Friday, April 10, 2009

Hebrew School is now in session

As a member of the klezmer rock band Golem, and the leader of Hebrew School, a indie rock band that pulls from hymns you might have sung preparing for your Bar or Bat Mitzvah, David Griffin is busy. He still has find to blog about the music goings-on in Brooklyn, though, and document his newest project.

"There lots of talk about what it's like to live in Sunset Park, the goings on and culture in Boroklyn, too," says Griffin, who's preparing for a CD release this April 14 at Public Assembly (see article after the jump).

Recent posts talk about Passover and friends Las Rubias del Norte, and, of course, his album release party.

Hebrew School calls this rockin' class to order

By Meredith Deliso

(Published in the 4.16.09 issue of 24/Seven)

As a freelance musician, jumping from the klezmer punk band Golem to The Murrays, as well as having played in the faux French pop band Nous Non Plus, David Griffin hasn’t had a project to call his own, until now.

Last year, a grant from the Six Points Fellowship for Emerging Jewish Artists enabled the musician to create Hebrew School, an indie rock band that takes inspiration from the sings Griffin grew up learning in, you guessed it, Hebrew school.

“I was always the guy who was in the band who would be told to show up at this time,” says Griffin. “My goal in getting the fellowship was to get my solo career off the ground.”

A partnership of Avoda Arts, JDub Records, and the National Foundation for Jewish Culture, the two-year grant enabled Griffin to get what was an idea – a mix of low-fi multi-instrumental indie rock, experimental music with contemporary and traditional Jewish covers – to a reality, putting a band together (comprised of Griffin on guitar, keyboard, vocals, trumpet, Taylor Bergren-Chrisman on bass, Timothy Monaghan on drums, Giancarlo Vulcano on guitar, and Julia Barry on vocals), do research and going into a studio to record an album.
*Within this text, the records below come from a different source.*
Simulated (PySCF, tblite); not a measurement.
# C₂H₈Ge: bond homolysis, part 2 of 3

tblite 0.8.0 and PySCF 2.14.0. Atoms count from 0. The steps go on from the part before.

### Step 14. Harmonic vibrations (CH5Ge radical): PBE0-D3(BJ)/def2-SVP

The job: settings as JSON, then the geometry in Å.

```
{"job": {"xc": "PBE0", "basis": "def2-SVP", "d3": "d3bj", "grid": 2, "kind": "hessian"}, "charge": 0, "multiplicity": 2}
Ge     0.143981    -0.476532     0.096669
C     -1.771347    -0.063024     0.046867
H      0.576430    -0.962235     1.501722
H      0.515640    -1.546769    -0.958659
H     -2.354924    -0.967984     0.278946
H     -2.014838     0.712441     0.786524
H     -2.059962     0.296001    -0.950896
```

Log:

Ironically, growing up in Malden, Mass, Hebrew School was the last place Griffin wanted to be.

“I would always call my mom and tell her I suddenly got sick at 3 o’clock,” says Griffin. “It actually worked out that I appreciate it later in life.”

As a musician, Griffin works out most of his music by ear, and the Hebrew songs he learned as a pre-teen have remained ingrained in his subconscious decades after needing to recite them, reincarnated today for the nostalgia factor rather than the religious.

“The band is definitely secular,” says Griffin. “I think that what we try to do is bring in these religious elements as fodder for creative containers for this kind of music.”

Pulling from popular Hebrew hymns, other musical influences coming of age in the early 90s, including Air Miami and Uncle Wiggly, and current sources of indie inspiration, such as Animal Collective and Camera Obscura, Griffin has created a ‘60s psych-esque album that, when listened closely, will reveal its sources to other Hebrew school graduates. The Shabbat hymn “Hinei Ma Tov” becomes a leisurely, loungey tune, while another popular hymn, “Adir Hu,” is reincarnated as the melancholy, subdued “Ancillary Devices (Adir Hu),” which hardly makes a peep compared to more robust performances of the hymn until the horns come in midway.

When the 10-track album drops April 14, Hebrew School celebrate with a release party at Public Assembly. After a “coming out” party at Park Slope’s Union Hall earlier this year, near Griffin’s Sunset Park neighborhood, the band wanted to branch out into another Brooklyn area, choosing the Williamsburg venue for the show.

“My goal here is to expand my reach into other parts of the city,” says Griffin, who will be joined on the bill by Will Daily, Mappa Mundi and the solo project of Hebrew School vocalist Julia Barry.

Buoyed by the opportunities the fellowship has granted, Griffin looks to use it as a springboard for his solo career, involving Jewish themes or otherwise.

“I see Hebrew School doing more for sure,” says Griffin. “I need some other sort of song project that’s separate from Hebrew School but shares some of the musical elements.”

With enough material for a second Hebrew School album, that may be in the music scene’s near future, when Griffin’s not bouncing around from one band to the next.

“I took some nice things from the other music projects I work on,” says Griffin. “I think Golem is a good example of that – we’re taking material that is thought of as serious and making it into something where hipsters go to rock club and let themselves go and dance, and maybe even smile.”

Hebrew School celebrate the release of their CD April 14 at Public Assembly (70 North 6th St.) at 9 p.m. Joining them on the bill are Julia Barry, Will Dailey and Mappa Mundi.